- From: Robert Burns <rob@robburns.com>
- Date: Fri, 24 Aug 2007 07:40:02 -0500
- To: Julian Reschke <julian.reschke@gmx.de>
- Cc: public-html@w3.org
I think the discussion over this has been interesting and fruitful. I
wonder if we might draw some productive issues from it.
We have a problem that file types are not labeled properly. Karl and
Leif identified one part of this issue as a disjoint between the
local practice of filename and the server practice of content
headers. Sam suggested we might change those headers by indicating !
important or something like that. Browsers have tried to solve this
problem by sniffing content (which actually contributes to the
problem since authors are unaware of their errors in setting metadata
because of the content sniffing). In addition to other approaches, I
like Roy's suggestion of treating the mismatches as an error (even if
we require that error be handled gracefully).
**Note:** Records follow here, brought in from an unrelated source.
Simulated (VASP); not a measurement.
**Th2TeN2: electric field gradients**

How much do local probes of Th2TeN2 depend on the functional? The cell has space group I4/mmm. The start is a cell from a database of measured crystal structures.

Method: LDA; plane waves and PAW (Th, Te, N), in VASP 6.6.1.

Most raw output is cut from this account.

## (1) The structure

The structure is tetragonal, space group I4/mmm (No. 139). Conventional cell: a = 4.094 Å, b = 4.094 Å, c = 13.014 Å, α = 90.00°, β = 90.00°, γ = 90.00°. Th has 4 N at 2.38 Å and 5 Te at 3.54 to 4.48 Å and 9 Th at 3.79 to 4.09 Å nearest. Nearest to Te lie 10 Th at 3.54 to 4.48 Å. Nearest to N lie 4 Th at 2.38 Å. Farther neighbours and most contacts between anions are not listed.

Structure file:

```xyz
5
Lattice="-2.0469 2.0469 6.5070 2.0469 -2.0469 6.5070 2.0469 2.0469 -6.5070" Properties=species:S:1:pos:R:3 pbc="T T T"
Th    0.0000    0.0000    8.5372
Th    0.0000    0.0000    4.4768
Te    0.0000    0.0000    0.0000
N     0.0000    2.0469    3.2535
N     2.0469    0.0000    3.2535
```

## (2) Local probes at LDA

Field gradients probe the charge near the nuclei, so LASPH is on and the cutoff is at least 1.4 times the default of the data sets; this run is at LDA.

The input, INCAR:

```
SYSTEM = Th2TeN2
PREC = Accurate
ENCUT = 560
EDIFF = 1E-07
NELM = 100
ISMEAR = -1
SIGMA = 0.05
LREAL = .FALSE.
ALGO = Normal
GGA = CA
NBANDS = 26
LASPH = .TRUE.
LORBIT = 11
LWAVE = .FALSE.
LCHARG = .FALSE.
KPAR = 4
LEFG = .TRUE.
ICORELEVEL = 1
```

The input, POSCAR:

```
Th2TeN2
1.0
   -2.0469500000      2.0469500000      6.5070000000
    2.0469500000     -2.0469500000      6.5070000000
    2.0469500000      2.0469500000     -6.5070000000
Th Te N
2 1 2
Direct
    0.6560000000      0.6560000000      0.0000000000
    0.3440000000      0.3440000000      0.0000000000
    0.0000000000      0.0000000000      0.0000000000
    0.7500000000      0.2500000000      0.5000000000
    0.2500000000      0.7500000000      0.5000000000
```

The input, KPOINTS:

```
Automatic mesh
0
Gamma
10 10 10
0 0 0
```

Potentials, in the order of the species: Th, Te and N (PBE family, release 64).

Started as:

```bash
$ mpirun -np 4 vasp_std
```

So I think we all have a good understanding of the general problem.
However, the specifics are the essential missing pieces from much of
the discussion. I propose we try to focus more on those. In
particular, 1) what is the source of author error in setting file
type information; and 2) how do browsers currently handle type
determination?
So here's some avenues of investigation:
Building on Kar's point about the mismatch between local and server
approaches:
• For local files, filename extensions have become the nearly
universal practice for setting file type handling in local file
systems. It would be useful to determine if authors make any
significant number of errors in setting filename extensions. If they
do, where does this happen and can we learn anything about why it
happens. Is there anything we as the HTML WG (or in cooperation with
other groups) can do to address this problem. Mac OS certainly
creates opportunities for author error in this respect in that other
type setting mechanisms can prevent authors from realizing a missing
filename extension (needed once the file goes tot he server or is
accessed using HTTP). However, modern Mac OS applications make if
difficult to create new content that doesn't have a proper filename
extension
• Servers typically try to map filename extensions to content type
headers. Servers may also be configured to provide content headers
that are not based solely on the filename extension (or not at all).
Is this a large source for the problem
iI suspect the server mapping issue is a big source of the problem.
That is authors set their filename extensions correctly because they
receive immediate local OS feedback when the filename extension is
wrong (except Mac OS provides other file type mapping techniques but
they are seldom used for web-family resource files).
It would be useful to know if this is a big source of the problem.
For example, it will do no good to specify a new 'important' content
header syntax if that too will be mis-configured. Typically the
problem may occur when new file formats become common where the
server has been installed and configured long before those formats
(and their associated filename extensions) came onto the scene.
Investigating these two issues (filename extensions and extension to
header mapping) might require mere discussion among the WG members.
What do we think about mistaken filename extensions? What do we think
about mistaken filename extension to content header mappings? Is
there any library research or research from W3C members that might
shed some light on the issue?
For example, if we explore these issues, and determine that filename
extensions nearly universally reflect the authors intentions, then
perhaps content sniffing is not the way to go (this is just a
hypothetical, it may not be the case). In that case browsers that
think they're providing greater value to their users by sniffing
content, are not doing that. It is the browser that treats filename
extensions or filename extensions in combination with content headers
as authoritative that will provide a better experience than content
sniffing. Sure content sniffing an image may be easy to do, but if
the only time an image has a different filename extension is the
times when an author wants it treated as a download (just as a semi-
flawed example) then the browser that doesn't sniff provides a better
user experience. At other times, a filename extension may be missing
or unknown. There it might make sense to turn to sniffing as another
(probably rare) fallback mechanism.
Determining the source of author error is one avenue of exploration.
The other specific that would help the conversation would be to
understand what browsers are doing now. It would be helpful for the
WG to conduct some research to find out how the latest browsers treat
content whose labeling differs for all sorts of resources and sub-
resources. So I suggest we might investigate
A. identifying how current browsers handle content based on
- content-type header
- filename extension
- @type attribute
- sniffed content
B. determine the browser priorities for the content indicators
listed in 'A' for:
- the main resource (including HTML, XML, RSS, ATOM, MPEG,
JPEG, PNG, etc.)
- LINK@href for style sheet data
- LINK@href for other data
- SCRIPT@src
- OBJECT@data
- IMG@src
- IMG@longdesc
- @cite
- A@href
- AREA@href
- etc.
I think having this information might help focus the conversation
better.
Take care,
Rob
Received on Friday, 24 August 2007 12:40:39 UTC